ATLANTA -- After a long day at Turner Field, the future suddenly looks a lot brighter for the New York Mets.
"I hope people saw this," said manager Terry Collins, no doubt referring to New York's long-suffering NL fans. "Certainly they're going to enjoy watching these two guys for a long time. They're going to be around."
Wheeler lived up the hype in his major league debut, pitching six scoreless innings to lead the Mets to a 6-1 victory over the first-place Atlanta Braves and a doubleheader sweep on Tuesday night.
In the opener, Harvey didn't allow a hit until the seventh and struck out a career-high 13 as New York held off the Braves 4-3.

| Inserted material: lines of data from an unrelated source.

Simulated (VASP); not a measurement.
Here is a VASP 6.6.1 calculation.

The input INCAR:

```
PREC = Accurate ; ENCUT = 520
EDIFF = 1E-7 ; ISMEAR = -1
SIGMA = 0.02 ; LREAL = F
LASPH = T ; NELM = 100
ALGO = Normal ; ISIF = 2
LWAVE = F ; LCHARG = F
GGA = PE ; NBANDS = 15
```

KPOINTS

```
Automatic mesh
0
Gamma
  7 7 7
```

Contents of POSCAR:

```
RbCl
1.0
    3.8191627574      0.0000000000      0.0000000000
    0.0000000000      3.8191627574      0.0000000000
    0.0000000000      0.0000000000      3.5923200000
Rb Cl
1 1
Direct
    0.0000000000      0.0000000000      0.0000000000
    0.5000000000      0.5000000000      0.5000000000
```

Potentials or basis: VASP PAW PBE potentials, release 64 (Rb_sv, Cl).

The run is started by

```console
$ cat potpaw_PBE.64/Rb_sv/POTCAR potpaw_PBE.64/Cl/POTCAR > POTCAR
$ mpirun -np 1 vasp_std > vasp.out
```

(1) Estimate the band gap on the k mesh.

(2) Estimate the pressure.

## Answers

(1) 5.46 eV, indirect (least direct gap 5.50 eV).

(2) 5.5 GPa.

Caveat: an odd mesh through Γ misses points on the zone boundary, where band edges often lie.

"I had some jitters going at first," said Wheeler, who went back out to sign autographs in his full uniform after the game. "Then I settled down a little bit, probably the fourth or fifth inning I think it was, found a rhythm, settled down, and I was able to throw all my pitches for strikes."
Wheeler gave up only four hits and struck out seven while consistently reaching the upper 90s on the radar gun. He struggled a bit with his control, walking five, but got out of every jam.
The performance was especially sweet since it came not far from where Wheeler grew up and came to prominence as a high school star at East Paulding High School in Atlanta's northwest suburbs, before going in the first round of the 2009 amateur draft.
He was cheered on by dozens of family and friends, who roared loudly from their seats behind the Mets' dugout. Also watching from a second-row seat behind home plate was former Braves star Chipper Jones, who sat with the young pitcher's parents. Jones and Wheeler have the same agent.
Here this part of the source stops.